In SQL Server, nvarchar values represent strings of Unicode code-points - I understand, by default, using UTF-16, values beyond 0xFFFF are represented as surrogate-pairs.
I wanted to set a default string value for an nvarchar UDF parameter which would contain special characters. T-SQL does not let you use hex-escape sequences in string literals, you must use the CHAR() OR NCHAR() functions to specify characters by their codepoint values, however you must use a literal for parameter default values: you cannot use NCHAR(). However I remembered that SQL Server also performs implicit conversion from varbinary to nvarchar, so:
CREATE FUNCTION DoSomething(
@foo nvarchar(50) = '\x0008', -- not supported by T-SQL syntax
@bar nvarchar(50) = NCHAR(8), -- forbidden: defaults must be a literal
@baz nvarchar(50) = 0x008 -- success!
)
I wanted to change the parameters to represent a comparison range, and I wanted the default values to represent the widest-possible range of values, thus letting me use Static SQL for a search function without needing OPTION(RECOMPILE) or the now-discredited (@foo IS NULL OR Table.Foo = @foo) pattern.

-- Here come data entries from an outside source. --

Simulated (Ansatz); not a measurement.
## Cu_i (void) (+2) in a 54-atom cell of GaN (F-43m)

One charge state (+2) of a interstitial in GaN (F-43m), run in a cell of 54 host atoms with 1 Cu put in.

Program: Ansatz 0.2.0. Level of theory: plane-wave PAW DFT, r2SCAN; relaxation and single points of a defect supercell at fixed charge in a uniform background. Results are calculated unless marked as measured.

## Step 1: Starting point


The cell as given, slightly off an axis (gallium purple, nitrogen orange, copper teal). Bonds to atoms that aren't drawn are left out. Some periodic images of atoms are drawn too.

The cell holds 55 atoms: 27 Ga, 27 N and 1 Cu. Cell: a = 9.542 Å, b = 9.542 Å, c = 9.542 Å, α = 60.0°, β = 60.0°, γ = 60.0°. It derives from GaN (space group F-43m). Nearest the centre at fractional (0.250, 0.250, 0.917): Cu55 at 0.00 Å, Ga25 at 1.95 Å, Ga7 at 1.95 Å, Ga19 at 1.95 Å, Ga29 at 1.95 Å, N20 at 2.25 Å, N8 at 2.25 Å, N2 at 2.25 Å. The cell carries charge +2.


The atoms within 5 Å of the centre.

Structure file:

So I changed my function to this:
CREATE FUNCTION DoSomething(
@fooMin nvarchar(50) = 0x0000,
@fooMax nvarchar(50) = 0xFFFF
)
/* SELECT goes here */
WHERE
Foo BETWEEN @fooMin AND @fooMax
I reasoned 0xFFFF would be high enough to accommodate any (practical) unicode text thrown at the system I was building.
However, to my surprise, the BETWEEN operator always returned false. I wondered if something might be up with the upper-bound operand so I changed it to 0x7FFF and it worked fine.
I tried 0x8FFF next and that also worked.
But 0x9FFF and then 0x9000 failed.
To my knowledge, there is nothing special about the 0x8FFF - 0x9000 boundary in Unicode. Wikipedia reports the Basic Multilingual Plane occupies 0x0000 - 0xFFFF and that 0x900 is simply another block in the CJK area: https://en.wikipedia.org/wiki/Plane_(Unicode)#/media/File:Roadmap_to_Unicode_BMP.svg and the UTF-16 surrogates start at 0xD800 and 0xDC00 - far away from 0x900.
Here's my test-case:
SELECT N'HELLO', 0xFF, ( CASE WHEN N'HELLO' BETWEEN 0x0000 AND 0xFF THEN 'yup' ELSE 'no' END ) UNION ALL SELECT N'HELLO', 0x0FFF, ( CASE WHEN N'HELLO' BETWEEN 0x0000 AND 0x0FFF THEN 'yup' ELSE 'no' END ) UNION ALL SELECT N'HELLO', 0x1000, ( CASE WHEN N'HELLO' BETWEEN 0x0000 AND 0x1000 THEN 'yup' ELSE 'no' END ) UNION ALL SELECT N'HELLO', 0x6000, ( CASE WHEN N'HELLO' BETWEEN 0x0000 AND 0x6000 THEN 'yup' ELSE 'no' END ) UNION ALL SELECT N'HELLO', 0x6FFF, ( CASE WHEN N'HELLO' BETWEEN 0x0000 AND 0x6FFF THEN 'yup' ELSE 'no' END ) UNION ALL SELECT N'HELLO', 0x7000, ( CASE WHEN N'HELLO' BETWEEN 0x0000 AND 0x7000 THEN 'yup' ELSE 'no' END ) UNION ALL SELECT N'HELLO', 0x7FFF, ( CASE WHEN N'HELLO' BETWEEN 0x0000 AND 0x7FFF THEN 'yup' ELSE 'no' END ) UNION ALL SELECT N'HELLO', 0x8000, ( CASE WHEN N'HELLO' BETWEEN 0x0000 AND 0x8000 THEN 'yup' ELSE 'no' END ) UNION ALL SELECT N'HELLO', 0x8FFF, ( CASE WHEN N'HELLO' BETWEEN 0x0000 AND 0x8FFF THEN 'yup' ELSE 'no' END ) UNION ALL SELECT N'HELLO', 0x9000, ( CASE WHEN N'HELLO' BETWEEN 0x0000 AND 0x9000 THEN 'yup' ELSE 'no' END ) UNION ALL SELECT N'HELLO', 0x9FFF, ( CASE WHEN N'HELLO' BETWEEN 0x0000 AND 0x9FFF THEN 'yup' ELSE 'no' END ) UNION ALL SELECT N'HELLO', 0xFFFF, ( CASE WHEN N'HELLO' BETWEEN 0x0000 AND 0xFFFF THEN 'yup' ELSE 'no' END )
And my results:
HELLO 0xFF yup HELLO 0x0FFF no HELLO 0x1000 no HELLO 0x6000 no HELLO 0x6FFF yup HELLO 0x7000 yup HELLO 0x7FFF yup HELLO 0x8000 no HELLO 0x8FFF yup HELLO 0x9000 no HELLO 0x9FFF no HELLO 0xFFFF no
So it seems that it isn't just the 0x7FFF - 0x8000 boundary, but other boundaries too.
I wondered if it might be because it's interpreting the binary literals as little-endian instead of big-endian, but then all of the literals ending in **FF would return true because they're greater than N'H'.